Usage of Secure C (memcpy_s, strcpy_s etc) functions on OpenSSL

Jordan Brown openssl at
Tue Nov 26 23:47:20 UTC 2019

On 11/26/2019 7:41 AM, Michael Wojcik wrote:
> The Appendix K functions (memcpy_s, etc) do NOT "remove buffer
> overflow kind of issues completely", and anyone who thinks they do is
> making a serious error. The Appendix K functions impose an additional
> check. That's all they do. It is possible, and in some use cases quite
> easy, for the developer to pass the wrong value for the destsz
> parameter and invalidate that check.
> Some C experts have argued that the length-checking versions of the
> library functions, either the C90 ones such as strncat or the Appendix
> K ones, are essentially pointless anyway; that the caller needs to
> handle truncation and so ought to know whether truncation (or
> overflow) would occur before attempting the operation.

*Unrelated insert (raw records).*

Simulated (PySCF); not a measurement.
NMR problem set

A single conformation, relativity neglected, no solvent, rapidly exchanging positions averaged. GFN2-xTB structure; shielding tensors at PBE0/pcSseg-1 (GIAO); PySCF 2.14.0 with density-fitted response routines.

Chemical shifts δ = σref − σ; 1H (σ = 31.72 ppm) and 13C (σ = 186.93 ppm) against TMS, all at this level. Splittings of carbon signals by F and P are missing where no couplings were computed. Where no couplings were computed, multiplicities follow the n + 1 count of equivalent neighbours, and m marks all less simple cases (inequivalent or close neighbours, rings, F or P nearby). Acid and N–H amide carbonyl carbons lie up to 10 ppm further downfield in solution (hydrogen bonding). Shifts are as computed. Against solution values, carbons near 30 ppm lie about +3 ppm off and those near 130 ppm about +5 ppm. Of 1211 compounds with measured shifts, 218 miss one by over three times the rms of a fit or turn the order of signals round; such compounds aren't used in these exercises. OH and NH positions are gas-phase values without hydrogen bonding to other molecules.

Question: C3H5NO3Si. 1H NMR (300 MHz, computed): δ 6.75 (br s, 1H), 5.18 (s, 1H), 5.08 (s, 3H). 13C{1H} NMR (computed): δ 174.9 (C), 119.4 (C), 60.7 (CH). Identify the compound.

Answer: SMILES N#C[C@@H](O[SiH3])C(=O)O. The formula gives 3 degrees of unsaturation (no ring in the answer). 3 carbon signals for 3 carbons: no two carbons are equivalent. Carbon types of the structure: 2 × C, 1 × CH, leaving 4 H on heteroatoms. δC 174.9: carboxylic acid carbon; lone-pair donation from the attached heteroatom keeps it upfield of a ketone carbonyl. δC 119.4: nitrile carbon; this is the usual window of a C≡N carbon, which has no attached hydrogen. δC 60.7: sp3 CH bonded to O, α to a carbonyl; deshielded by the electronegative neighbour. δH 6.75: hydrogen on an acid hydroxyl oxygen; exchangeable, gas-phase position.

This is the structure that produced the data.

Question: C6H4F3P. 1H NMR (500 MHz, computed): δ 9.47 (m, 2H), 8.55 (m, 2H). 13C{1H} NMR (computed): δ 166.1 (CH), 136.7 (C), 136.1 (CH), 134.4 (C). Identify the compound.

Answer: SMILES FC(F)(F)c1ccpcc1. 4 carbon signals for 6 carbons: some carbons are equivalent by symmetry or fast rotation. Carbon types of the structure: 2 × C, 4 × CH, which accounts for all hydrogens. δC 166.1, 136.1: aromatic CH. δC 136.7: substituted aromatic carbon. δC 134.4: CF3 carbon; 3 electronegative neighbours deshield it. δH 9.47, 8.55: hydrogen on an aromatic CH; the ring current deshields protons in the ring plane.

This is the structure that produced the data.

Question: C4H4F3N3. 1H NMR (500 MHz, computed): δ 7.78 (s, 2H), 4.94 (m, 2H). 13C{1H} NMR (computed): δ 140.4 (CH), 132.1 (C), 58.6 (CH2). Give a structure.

I was initially a fan of them when I first heard of them, but have since
soured on them, as have others.  They are very nearly useless for
libraries, because their behavior is controlled on a process-global
basis.  The library cannot assume that the "bad" cases will result in
aborts, because the application might have chosen to have them return
errors instead.  That means that the library has to check for and handle
all of those "should be impossible" error cases.